Teaching and Learning at Home and Abroad

Photo of Megan Bond

Photo of Megan Bond

by Sharday Mosurinjohn, July 2012

When Megan Bond started teaching, she wasn’t sure if she would do it for very long. “In my third year teaching, I thought to myself: ‘I am so lucky that this is what I should be doing,’” Bond reflects. “I didn’t plan it. I just fell into it.” After finishing her BA in History and Sociology at Acadia University in Nova Scotia, Bond was wondering what to do next. “I looked at my life and saw how much time I’d spent working with kids, so that helped to shape my choice.” Bond spent two and a half years volunteering with children with special needs during her undergraduate degree through the S.M.I.L.E. Program (which stands for Sensory Motor Instructional Leadership Experience). She also worked as a camp counselor in New Hampshire for a summer, and volunteered in a number of classrooms to help out teachers. Despite all this, Bond hadn’t thought about teaching till the last year of undergrad.

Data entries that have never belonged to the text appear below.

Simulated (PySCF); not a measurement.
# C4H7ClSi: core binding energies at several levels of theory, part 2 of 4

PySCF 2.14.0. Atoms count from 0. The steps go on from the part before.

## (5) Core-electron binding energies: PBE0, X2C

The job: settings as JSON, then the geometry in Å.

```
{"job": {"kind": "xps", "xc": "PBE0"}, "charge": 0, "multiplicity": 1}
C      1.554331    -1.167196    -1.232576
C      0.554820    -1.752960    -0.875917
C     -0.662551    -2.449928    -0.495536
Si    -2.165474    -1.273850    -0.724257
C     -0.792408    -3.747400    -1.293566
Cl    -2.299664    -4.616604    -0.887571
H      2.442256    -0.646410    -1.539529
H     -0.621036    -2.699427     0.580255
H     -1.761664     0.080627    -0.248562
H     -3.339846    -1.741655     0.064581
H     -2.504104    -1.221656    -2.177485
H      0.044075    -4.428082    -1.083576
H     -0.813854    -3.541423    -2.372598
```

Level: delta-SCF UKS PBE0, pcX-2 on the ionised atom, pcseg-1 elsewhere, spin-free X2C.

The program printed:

Jumping into the professional world wasn’t just a matter of settling into a new job, either, it also became an exploration of living in a different country and learning to navigate a different way of life. Bond’s first job after graduating from Queens’ Bachelor of Education was in London, England teaching kindergarten in the state school system. “It was hard!” she exclaims, “I was working in a low socioeconomic status area, which faced a lot of challenges. It was a place that was full of extremes, but it was great living in Europe, being in an exciting city, and working with other teachers from other cultures and background and experiences.” After this time, she took a year off teaching, traveled to New Zealand, and then back to Queen’s to attend the Teachers' Overseas Recruiting Fair (TORF). Eventually, Bond found a job through a networking website that was advertised there (tieonline.com), for herself and her teaching partner at an international school in Mongolia. Originally hired as grade two classroom teacher for one year, Bond ended up staying for three.

What kept her there? “The first year abroad for anyone is a huge change, so there’s the experience of going through a settling in period, redefining yourself in a new context, asking questions like ‘do I belong,’ and ‘who am I in this place,’” elaborates Bond. And after these ups and downs, she says, Mongolia “deserved a second year.” Throughout the next year, the new teacher spent more time learning more about Mongolia and exposing herself to more of the social spaces outside of the international school community. “The second year was about finding where the beauty is.” By the end of that year, Bond and her teaching partner had split up and this shift inspired her to challenge herself to have her own experience in Mongolia, immerse herself in local city life, and, she says, “prove to myself that I was capable and strong enough and brave enough to do it on my own.”

No small part of the decision to stay was Bond’s love of working with her students. “The kids responded positively to me, they were enthusiastic and curious. It was interesting that because of the Americanization of the media, they were more aware of me culturally than I was of them, initially.” In addition to teaching standard classroom courses, Bond drew on her dance history (nine years of tap and jazz) to develop a dance class. “It was such a creative outlet to choreograph and the kids loved it. I said ‘let’s all just be new learners,’ and researched all kinds of dance styles to try out. One of the best parts was that I found the kids who had the hardest time in the classroom looked forward to dance the most.”

A sense of holistic wellness and being open to “the unintended curriculum” is important to Bond. To balance her studies, she does photography, writing (under the aptly titled blog Tales of a VagaBond), cycling, knitting, painting (“in Mongolia, furniture is highly decorated with bright orange paint, and I’d like to experiment with that on a small scale”), and running. In fact, after having met a couple in Asia who were running a marathon in every continent, Bond adopted this goal as her own. She completed her second marathon just a few weeks ago in Ottawa and her very first while she was still in Asia.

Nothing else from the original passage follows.